For whatever the reason, Jackie didn't sign on the sweetspot of a baseball unless it was team signed. He always signed on a side panel and usually started at the very top which meant the tip of the pen skipped along the seams. I hesitate to say he "never" signed the sweet spot because I remember seeing this one from the early 2000s and to my knowledge it's the only one authenticated by JSA and PSA.
To my knowledge this is the only authentic Jackie Robinson single signed baseball on the sweet spot, dated 1966. (PSA)
Only a limited amount of Jackie Robinson single signed baseball are in existence and they have steadily increased in value. In fact, in the last 10 years prices have doubled from about $12,500 to $25,000. I can remember the live auctions from the 1980's and 90s when I could purchase them for $3,000 or less. Even in the early 2000s I bought several for only $5,000-$7,000.
(above) I owned this particular high grade single signed Jackie Robinson baseball which sold circa 2007 for $15,000. Today its worth $30,000 plus!
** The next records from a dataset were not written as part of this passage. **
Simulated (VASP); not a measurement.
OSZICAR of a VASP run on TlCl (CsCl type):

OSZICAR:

(above) This Mint 9 Graded single signed Jackie sold for over $100,000 in 2013. And it's on an Official AMERICAN League baseball. Imagine it was from his playing days on an Official NATIONAL League Baseball.
So well documented are the pressures that Jackie Robinson was forced to deal with, given the time and societal circumstances during which he played. However, his brilliance on and off the field could not be ignored. We're certainly glad the baseball purists of the time recognized Jackie's impact, because it allows us to carry on baseball's rich tradition and honor the man who wore #42. It's tough to impress us here at Brigandi's, simply because we've seen so much. But that said, there's still something about Jackie Robinson's flowing signature that gets us excited and takes us back to that Golden Age.